Paragraph Level Search Results on WordPress Using Digress.it and Yahoo Pipes

One of the many RSS related feature requests I put in when we were working on the JISCPress project was the ability to get a page level RSS feed out where each paragraph was represented as a separate item the page feed.

WordPress already delivers a single item RSS feed for each page containing just the substantive content of the page (i.e. the content without the header, footer and sidebar fluff), which means you can do things like this, but what I wanted is for the paragraphs on each page to be atomised as separate feed elements.

Eddie implemented support for this, but I didn’t do anything with it at the time, so here’s an example of just why I thought it might be handy – paragraph level search.

At the moment, searching a document on WriteToReply returns page level results – that is, you get a list of search results detailing the pages on which the search term(s) appear. As you might expect with WordPress, we can get access to these results as a feed by shoving feed in the URI, like this:
http://ouseful.wordpress.com/feed?s=test

Paragraph level feeds, as implemented in the Digress.it WordPress theme we were developing, are keyed by URLs of the form:
http://writetoreply.org/legaldeposit/feed/paragraphlevel/annex-c-online-content-to-be-published/#56

That is:

http://writetoreply.org/DOCNAME/feed/paragraphlevel/PAGENAME/#PARA_NUMBER

So can you guess what I’m gonna do yet…?

First of all, grab the search feed for a particular query on a particular document into a Yahoo Pipe:

Rewrite the URI of each page liked to in the results feed as the full fat, itemised paragraph feed for the page, and emit those items (that is, replace each original search results item with the set of paragraph items from that page).

The next step is to filter those paragrpah feed items for just the paragraphs that contain the original search terms:

We need to rewrite the link because (at the time of writing) the page paragraphs feed doesn’t link to each paragraph, it links to the parent page (a bug report has been made;-)

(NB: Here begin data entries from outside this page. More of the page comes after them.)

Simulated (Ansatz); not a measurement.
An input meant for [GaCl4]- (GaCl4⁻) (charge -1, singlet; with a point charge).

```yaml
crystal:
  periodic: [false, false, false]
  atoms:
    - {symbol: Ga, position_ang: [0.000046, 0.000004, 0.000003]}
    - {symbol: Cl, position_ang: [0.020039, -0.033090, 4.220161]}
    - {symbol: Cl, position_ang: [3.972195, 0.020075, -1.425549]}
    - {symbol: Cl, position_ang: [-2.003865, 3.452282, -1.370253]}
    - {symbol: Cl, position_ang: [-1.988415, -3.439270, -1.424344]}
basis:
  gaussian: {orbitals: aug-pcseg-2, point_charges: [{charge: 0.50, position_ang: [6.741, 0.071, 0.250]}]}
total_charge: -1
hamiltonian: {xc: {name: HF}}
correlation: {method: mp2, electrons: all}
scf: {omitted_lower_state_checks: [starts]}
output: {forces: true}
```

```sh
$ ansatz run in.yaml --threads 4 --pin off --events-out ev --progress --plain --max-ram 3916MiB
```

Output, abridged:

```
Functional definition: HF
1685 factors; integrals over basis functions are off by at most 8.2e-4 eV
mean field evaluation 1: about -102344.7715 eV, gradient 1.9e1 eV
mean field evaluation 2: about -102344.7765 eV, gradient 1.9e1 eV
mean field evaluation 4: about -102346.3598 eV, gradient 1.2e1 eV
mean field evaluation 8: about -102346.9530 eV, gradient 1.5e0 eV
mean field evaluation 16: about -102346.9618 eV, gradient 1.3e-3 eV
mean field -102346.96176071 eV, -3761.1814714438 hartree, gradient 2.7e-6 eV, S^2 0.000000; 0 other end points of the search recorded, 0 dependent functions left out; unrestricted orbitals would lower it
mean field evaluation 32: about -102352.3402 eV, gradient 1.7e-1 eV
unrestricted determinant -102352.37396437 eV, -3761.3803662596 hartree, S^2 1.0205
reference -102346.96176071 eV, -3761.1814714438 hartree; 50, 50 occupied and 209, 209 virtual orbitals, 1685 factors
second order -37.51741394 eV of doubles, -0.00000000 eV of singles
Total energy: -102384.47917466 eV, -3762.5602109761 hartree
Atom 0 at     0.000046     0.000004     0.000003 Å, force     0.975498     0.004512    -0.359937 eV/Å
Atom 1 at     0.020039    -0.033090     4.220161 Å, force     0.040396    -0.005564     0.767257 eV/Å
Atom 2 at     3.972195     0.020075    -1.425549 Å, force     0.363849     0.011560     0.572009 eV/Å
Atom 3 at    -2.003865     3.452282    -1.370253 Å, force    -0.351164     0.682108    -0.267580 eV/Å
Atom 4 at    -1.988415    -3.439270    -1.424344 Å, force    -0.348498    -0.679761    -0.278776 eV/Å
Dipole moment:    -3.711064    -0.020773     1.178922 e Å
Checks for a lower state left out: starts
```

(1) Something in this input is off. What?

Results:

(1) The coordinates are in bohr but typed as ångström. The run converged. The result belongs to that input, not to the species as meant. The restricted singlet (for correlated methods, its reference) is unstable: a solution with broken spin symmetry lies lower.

You can find the pipe here: Double dip JISCPress search

Note that at the time of writing, there’s also a problem with the paragraph number reported in the link (again a report has been made), a workaround patch for which is included in this pipe.

What this means is that we now have a workaround for indexing into individual paragraphs using a search term. If we tag content at the paragraph level, (e.g. by running a page-level paragraph feed, or double dip search results feed through OpenCalais), we can generate related search links into the document, or other documents on the platform, at a paragraph level, increasing the relevance, or resolution (in terms of increased focus), of the returned results.

Just by the by, the approach shown above is based on a search, expand and filter pattern, (cf. a search within results pattern) in which a search query is used to obtain an initial set of results which are then expanded to give higher resolution detail over the content, and then filtered using the original search query to deliver the final results. If a patent for this doesn’t already exist for this, then if I worked for Google, Yahoo, etc etc you could imagine it being patented. B*****ds.

PS here’s a trick I picked up from Joss’ blog somewhere for reversing the order of feed items published by WordPress:
http://writetoreply.org/legaldeposit/feed/?orderby=ID&order=ASC
I assume these parameters also work?